While Dinesh Dalmia remains in the custody of the Central Bureau of Investigation in Chennai, federal prosecutors filed charges against him in the US, while the Federal Bureau of Investigations (FBI) continued to probe the deals that duped at least 80 American financiers including several well known banks. After fleeing India to escape prosecution for securities fraud and then fleeing the US this January after duping financiers to the tune of $130 million (including around $30 million to British financiers), Dinesh Dalmia’s luck seems to have run out.
A Chennai court is understood to have cleared “polygraph, narco-analysis and brain mapping tests” to be conducted on him to get his cooperation. Such tests would probably have been considered a serious human rights violation in the US, but in India, the court reportedly considered it better and more humane than third-degree methods of the police.
Interestingly, the Americans are already probing the Dalmia-Allserve relationship that developed after 2002, while the Indian investigators are still stuck in the stock market scam of 2000 where he introduced fake shares in the market having surreptitiously and illegally enhanced the capital of DSQ Software.
The missing link is when he stripped DSQ Software of all valuable contracts (which he sold to Scandent Network, later Scandent Solutions) in April 2002 and spun off the foreign offices of the company into separate companies which were later used to kick-off the call centre business. Dalmia pocketed Rs 145 crore from the sale of DSQ Software’s lucrative contracts to Scandent, but none of that money ever reached DSQ Software, the listed company.
In April 2002, I wrote: ‘‘Companies with the Scandent Network name and different suffixes are also being registered across Europe for enabling the sale. The DSQ companies, including those located abroad, which Dalmia has renamed under the head Total Infosystems are being divided into two categories. The ‘target companies’ are the DSQ companies and they will transfer specified assets, lucrative contracts, nearly 90 per cent of the employees, the goodwill and intellectual property owned by the group.’’
‘‘The ‘mirror companies’ (the nomenclature is self explanatory) are those to which the assets will be transferred by DSQ Software. The transactions were expected to be completed by April 5, 2002. The contracts transferred by DSQ Software, DSQ Europe and Total Infosystems included those with Peregrine Systems Inc, the California-based Liberty Mutual Group, Exel Logistics (formerly known as MSAS Global Logistics Ltd). The deal has never been reported to DSQ Software’s Indian shareholders.’’

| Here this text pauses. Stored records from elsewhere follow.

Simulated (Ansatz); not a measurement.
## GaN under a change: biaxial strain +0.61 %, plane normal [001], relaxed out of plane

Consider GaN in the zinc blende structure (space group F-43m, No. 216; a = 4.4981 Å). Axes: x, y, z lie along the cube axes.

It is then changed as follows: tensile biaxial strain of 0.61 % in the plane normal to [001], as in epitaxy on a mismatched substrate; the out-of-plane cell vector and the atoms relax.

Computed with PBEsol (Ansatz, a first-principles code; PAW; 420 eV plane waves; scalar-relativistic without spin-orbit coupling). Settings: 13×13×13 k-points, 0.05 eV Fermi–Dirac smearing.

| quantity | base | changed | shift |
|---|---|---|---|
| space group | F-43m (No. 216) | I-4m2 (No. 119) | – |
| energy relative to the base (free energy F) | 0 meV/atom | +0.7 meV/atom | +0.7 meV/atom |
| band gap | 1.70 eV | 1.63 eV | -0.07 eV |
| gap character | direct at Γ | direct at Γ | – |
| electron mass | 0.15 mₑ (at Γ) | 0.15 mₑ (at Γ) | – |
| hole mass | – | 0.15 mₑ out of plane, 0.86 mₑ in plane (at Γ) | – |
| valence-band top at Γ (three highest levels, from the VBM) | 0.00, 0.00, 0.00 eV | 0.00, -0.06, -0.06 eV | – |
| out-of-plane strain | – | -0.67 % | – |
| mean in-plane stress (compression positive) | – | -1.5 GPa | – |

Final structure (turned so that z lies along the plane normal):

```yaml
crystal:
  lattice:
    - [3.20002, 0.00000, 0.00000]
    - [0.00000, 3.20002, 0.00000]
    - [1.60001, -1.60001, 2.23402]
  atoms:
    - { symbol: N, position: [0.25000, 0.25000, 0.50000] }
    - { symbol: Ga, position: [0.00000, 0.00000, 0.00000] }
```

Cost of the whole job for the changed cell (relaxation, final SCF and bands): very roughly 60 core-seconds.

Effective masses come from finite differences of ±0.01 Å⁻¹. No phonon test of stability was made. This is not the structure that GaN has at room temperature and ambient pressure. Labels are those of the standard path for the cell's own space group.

The Ministry of Company Affairs (DCA) still allowed him to compound several of his offences. It was only in 2005 that the Company Law Board ordered the appointment of nominee directors on the board of DSQ Software and put them in charge of management. The Serious Frauds Office, which also operates as a part of the MCA has yet to make any known headway in the investigation, although details about Dalmia’s shenanigans are spewing out through media efforts in Indian and the US.
After Scandent acquired the DSQ contracts, it set up base in Bangalore and even got listed on the Indian bourse through a reverse merger with SSI, which it had acquired. Scandent never
had to file a prospectus or face detailed scrutiny by the regulator. Dalmia vanished from India after the Scandent deal in 2002 despite a red-corner Interpol notice against him. He set up base in the US by acquiring a palatial mansion at New Jersey and a fancy red Ferrari. Soon enough, DSQ Software’s branch office was converted into the US headquarters of Allserve Systems. The Allserve story has also ended after the bankruptcy filing in the US. Its operations in London were the first to shut down, followed by those at Bangalore, Gurgaon and Chennai.
Again, Dalmia’s employees have suffered the consequences. Dalmia began to default on US repayments since April 2005, but filed for bankruptcy only around November 2005. By January 2006, employees at Allserve’s Indian operations were not being paid. An employee writing on condition of anonymity says, “We had a big drama and Dharna in the company” to demand payment. After three days of agitation and stoppage of work, we received 50% of our salary”.
But the impact on operations was drastic. The staff strength at that BPO dropped from over 500 per shift to a mere 50-odd employees. At the end of February, the emails stopped and the operations have probably shut down. Meanwhile, Dalmia’s US financiers and investigators are still unscrambling his operations.
The Star-Ledger, has a colourful description of the dawning realisation of how they were duped which merits repetition. ‘‘Charles Stanziale (the bankruptcy trustee) stood yesterday in the ‘cool room’, a climate-controlled, glass-enclosed corner office in North Brunswick where a cluster of cables was designed to link a bank of 6-ft-tall, flashing computer servers to clients across the globe. When tanziale and his associates pulled the plugs on the machines a few weeks ago, a funny thing happened: nothing. “Nobody called,” he said.’’ ‘‘The hardware represented the crumbs left behind from a memorable feast. The host, authorities say, was Dinesh Dalmia. Using aliases, subordinates and shell companies, Dalmia allegedly persuaded seasoned US financial companies to invest more than $100 million in his plan to equip call centers in India. Had they looked closely, the investors would have discovered the hardware was outdated, useless machinery’’, says the writer John P. Martin.
According to Christopher Byron of the New York Post, Dalmia faces up to 40 years in a US prison if he is extradited and convicted on all counts.